Love Nest (Joseph Newman, 1951) Budding novelist Jim Scott (William Lundigan) comes back from military service in Europe, stationed in France, only to find that he's changed jobs and addresses. In his absence, wife Connie (top-billed June Haver) has taken the money he's sent home and put the down payment on a New York brownstone, complete with noisy water-pipes, a coal-fired furnace (coal deliveries are problematic) and eccentric tenants.
He meets them pretty quickly; he walk in on the shower of one of them when he finds that Connie has moved to the English basement to accommodate all the tenants and for their convenience--the upper floors all have the nice rooms and, after all, they can fix things up. The tenants include the usual lower middle class families, widows, and "kravitzers," all with issues, but take more of an interest in things when Jim comes home. For him, his first hours home are a "boot camp" of things that can go wrong, like that chandelier he keeps bumping his head on, and the entryways that are just a little too low. Civilian life will be painful and take some getting used to.

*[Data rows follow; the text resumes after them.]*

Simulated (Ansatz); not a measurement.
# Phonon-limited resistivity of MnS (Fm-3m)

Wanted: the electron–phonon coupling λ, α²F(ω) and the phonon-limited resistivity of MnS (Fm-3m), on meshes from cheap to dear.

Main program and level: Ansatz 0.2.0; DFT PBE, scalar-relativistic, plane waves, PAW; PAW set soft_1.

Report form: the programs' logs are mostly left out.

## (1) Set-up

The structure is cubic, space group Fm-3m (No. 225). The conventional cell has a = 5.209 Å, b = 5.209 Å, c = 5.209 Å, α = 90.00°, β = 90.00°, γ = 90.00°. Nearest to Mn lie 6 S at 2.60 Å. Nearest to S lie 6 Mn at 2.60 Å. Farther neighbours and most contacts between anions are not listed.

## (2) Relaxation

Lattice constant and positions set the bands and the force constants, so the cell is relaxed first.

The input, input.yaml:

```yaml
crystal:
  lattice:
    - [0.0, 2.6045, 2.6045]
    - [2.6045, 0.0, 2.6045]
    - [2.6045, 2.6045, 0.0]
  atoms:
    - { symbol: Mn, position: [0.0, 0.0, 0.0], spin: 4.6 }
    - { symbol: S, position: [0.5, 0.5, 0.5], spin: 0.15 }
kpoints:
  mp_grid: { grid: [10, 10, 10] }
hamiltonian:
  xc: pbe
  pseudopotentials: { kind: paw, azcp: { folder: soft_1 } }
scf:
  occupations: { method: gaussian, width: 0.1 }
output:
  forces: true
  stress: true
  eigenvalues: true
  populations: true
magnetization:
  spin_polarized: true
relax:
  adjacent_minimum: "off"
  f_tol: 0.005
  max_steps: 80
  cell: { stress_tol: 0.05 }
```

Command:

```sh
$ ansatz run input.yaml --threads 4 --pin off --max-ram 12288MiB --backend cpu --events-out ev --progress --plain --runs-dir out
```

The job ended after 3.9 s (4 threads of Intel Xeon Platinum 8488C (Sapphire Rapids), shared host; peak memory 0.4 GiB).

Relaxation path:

That's why you have friends, like Ed (Jack Paar--yup, that Jack Paar), who barges in on their reunion night with a bottle of champagne, a welcome home present for Jim (a hammock), and a little too much unwanted attention to Connie for Jim's comfort. That's the thing about this apartment building--everybody is in some sort of love confluence, or pining for it. It makes things...complicated.
Take Bobbie Stevens--when an apartment upstairs goes empty, Jim is only too happy to offer it to his "old Army buddy" (as he tells Connie). But, when Bobbie shows up, it's in the form of Marilyn Monroe (take note, if you're watching just for her, she doesn't show up until 33 minutes into the movie), much to Connie's suspicions, and her name is actually Roberta, former WAC. Jim's been tasked with repainting the place to spruce it up, but with all the PG shenanigans going on, the only appropriate color would be green. It turns a darker shade when Ed takes an interest in Bobbie, and her apartment seems to become the party center of the address.
Then, there's kindly Mr. Patterson (Frank Fay)--call him "Charley"--who takes an apartment, pays with cash that he produces from a wad of bills, and who takes unexpected business trips that he's a little vague about...but he comes home flush with cash, and renews his interest in the local ladies who find him gentlemanly in the "old school" way and not entirely unattractive. Everybody likes "Charley"...except when Connie and Jim go out for an anniversary dinner and find Charley at the same restaurant dancing with another woman...when he's said that he's out of town on a business venture. Seems Charley is a lothario making his living fleecing lonely widows out of spending money.
Love Nest was written by I.A.L. Diamond, who'd done quite a few screenplays, but was about to have his closest partnership with Billy Wilder--they'd be collaborating on Love in the Afternoon (released in 1957) and work non-stop until the end of their careers. You can tell Diamond's light touch with just a dash of sauciness--his next work would Monkey Business for Howard Hawks (he did a lot of work with Monroe), but with an affectionate wink that never turns salacious (at least until his work with Wilder in the 1960's). Director Joseph Newman keeps everything light and breezy and nobody seems discontented for long, not even when building complications come along and Jim and Connie start actively seeking selling the place.
I was attracted to look at Love Nest for one reason...it was the last film of Frank Fay, who originated the role of Elwood P. Dowd in "Harvey" on Broadway. One can see where Fay might have been successful in the role; his Charley is always generous and affable, but slightly seedy and the way he plays it can't help giving you the feeling that he's hiding something. His Elwood must have certainly been darker than James Stewart's, which might have been one of the reasons that the play was the fourth longest running drama in Broadway history.
One other note: if the title tune "Love Nest" seems familiar to older folks, it's because it was used as the theme song for "The Burns and Allen Show" from 1950 to 1958--it was originally composed in 1920.